BOTHELL, Wash. – Joe Avant walks around this University of Washington campus here, just off I-405, and smiles.
“It’s really worked for me,” says the UW senior, “The one on one times with the professor, small classes, really good library, facilities are close. I just really enjoy it.”
But at least one state lawmaker wonders if there is enough return on the investment at schools, like the one in Bothell, and whether the state should continue to fund branch campuses.
“I think we have to look at the locations of branch campuses,” says Kathy Haigh, (D-Shelton), House Education Appropriations Chair. “It’s going to be a conversation we’re going to have to have in the legislature. There is a significant amount of money, when you have programs, buildings you have to keep up, and all those operations costs you have.”
“If kids can go to other places and get [an education], are the savings real for colleges?” she asks.
The suggestion comes on the heels of Governor Chris Gregoire’s budget reduction plan she unveiled last week. University of Washington President Dr. Michael Young says it could force the UW to find $82 million dollars in reductions. UW has branch campuses in Bothell, and Tacoma.
Washington State University has branch campuses in Spokane, Tri-Cities, and Vancouver. The Tri-Cities campus has 1,536 students this semester. Vancouver has 3,099.
“It’s a non-starter,” says WSU President Dr. Elson Floyd of Haigh’s suggestion. “Closing branch campuses quite frankly is not the solution. It reduces access in a very dramatic way, but it does reflect the severity of the fiscal crisis we find ourselves up against.”

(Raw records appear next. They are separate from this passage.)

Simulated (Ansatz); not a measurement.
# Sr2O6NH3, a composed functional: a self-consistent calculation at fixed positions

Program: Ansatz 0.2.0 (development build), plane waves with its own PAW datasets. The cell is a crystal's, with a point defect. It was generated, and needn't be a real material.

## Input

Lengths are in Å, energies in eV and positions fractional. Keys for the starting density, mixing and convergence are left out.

Floyd, who called Gregoire’s proposal as “draconian, at best”, says the branch campuses are vital to providing higher education to people in southeast and southwest Washington.
UW also claims the loss of branch campuses would be devastating. The UW Department of External Affairs provided numbers Tuesday suggesting it has already absorbed cuts of nearly 50 percent in the last three years, including reduced funding for the Bothell and Tacoma campuses. The UW says the campuses are vital for providing space for students. Last year, UW received 25,000 freshman applications for 5,800 slots. Bothell’s undergrad head count has doubled since 2007.
Larry Seaquist, (D-Gig Harbor), chairs the State House Higher Education Committee, and says he’s been touring the branch campuses this summer. It’s been part of his work for a task force looking into potential cost savings.
“I wouldn’t even want to think about closing branches,” he says. Seaquist says members of the task force also looked at what he called “worst of the worst case scenarios” like the closure of Eastern Washington or Central Washington University.
But ultimately, Seaquist says he decided, “We need more graduates. We can’t cut branches or campuses.”
Haigh says lawmakers will have to be creative to fill the projected funding void.
“The state used to provide two-thirds of a student’s higher education three years ago. It’s now a third of that. It’s completely flipped,” says Haigh, “If kids can be in the same program 20 miles down the road, we have to have that conversation.”